Twitter’s board of directors adopted a poison pill plan which, taken out of context, sounds a bit dramatic.
People – seriously?
It was just a tweet.
So what is a poison pill and why are people in suits talking about them?
Sometimes companies buy other companies – they stage a takeover.
If that takeover is negotiated with the company’s board of directors, a company’s sold relatively drama-free, but if not it’s a hostile takeover.
Now companies might reject a takeover for any variety of reasons, even if the deal appears profitable and could apparently benefit shareholders.
It’s possible the takeover could fail – that’s a bad look.
There’s also other considerations like how employees will be affected or, in Twitter’s case, the user base – the Tweeters!
Protect the Tweeters!
Whatever it may be, one option companies have is a poison pill plan.
There’s no cyanide – a poison pill plan is pretty transactional:
If an investor, the one taking over the company, reaches a certain threshold of ownership – in Elon’s case, 15% – companies give their shareholders the right to purchase additional shares at a discount.
If Elon were to hit that 15%, Twitter would offer its shareholders the option to pay 210 dollars for 420 dollars worth of newly issued Twitter stock at the current market price.
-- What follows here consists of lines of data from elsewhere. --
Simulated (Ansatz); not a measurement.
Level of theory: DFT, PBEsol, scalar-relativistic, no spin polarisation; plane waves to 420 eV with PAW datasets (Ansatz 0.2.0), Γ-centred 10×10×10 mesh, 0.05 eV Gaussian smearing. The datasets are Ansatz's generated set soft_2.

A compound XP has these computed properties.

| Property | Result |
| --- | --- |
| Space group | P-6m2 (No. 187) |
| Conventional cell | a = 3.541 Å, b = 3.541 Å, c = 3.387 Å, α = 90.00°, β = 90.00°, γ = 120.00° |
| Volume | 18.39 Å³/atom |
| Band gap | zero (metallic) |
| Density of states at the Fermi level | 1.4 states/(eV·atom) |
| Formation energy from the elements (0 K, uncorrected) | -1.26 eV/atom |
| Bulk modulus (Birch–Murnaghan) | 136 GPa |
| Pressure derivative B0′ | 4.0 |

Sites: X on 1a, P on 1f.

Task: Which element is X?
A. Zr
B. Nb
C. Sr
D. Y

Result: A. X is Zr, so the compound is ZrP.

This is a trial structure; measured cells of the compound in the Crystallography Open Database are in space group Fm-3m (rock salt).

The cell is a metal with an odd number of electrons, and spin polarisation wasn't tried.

With a deal like that, shareholders are bound to load up.
As more shares are issued, Elon’s ownership percentage would drop and to maintain that percentage, more money would be required.
Now his takeover starts to feel like taking a poison pill.
And people don’t talk about this: although the poison kills you there’s also like a really gassy bloated uncomfortable part.
You don’t want that.
The mere threat of a poison pill tends to be an effective defence.
The plans are actually rarely triggered, which can be a good thing:
Issuing more shares can dilute all of the other shareholders’ stakes, too requiring everyone to put more money in to maintain their stake.
Poison pill plans actually aren’t that unusual – about two percent of S&P 500 companies had poison pill plans as of April 2020.
In 2012, Netflix adopted a poison pill plan to fend off activist investor Carl Icahn who was potentially angling to pawn Netflix off to one of the tech giants.
Recently, Kohl’s joined the pill gang after some buyout offers, which they said (quote): “did not adequately reflect Kohl’s future growth”, reports Reuters.
Poison pill plans aren’t exactly spy movie levels of thrilling but they are effective tools in a company’s arsenal when facing a buyout that isn’t quite at the corner of happy and healthy.
Oh, that’s just iron.
This is a poison pill.
Oh wait, this is the same one…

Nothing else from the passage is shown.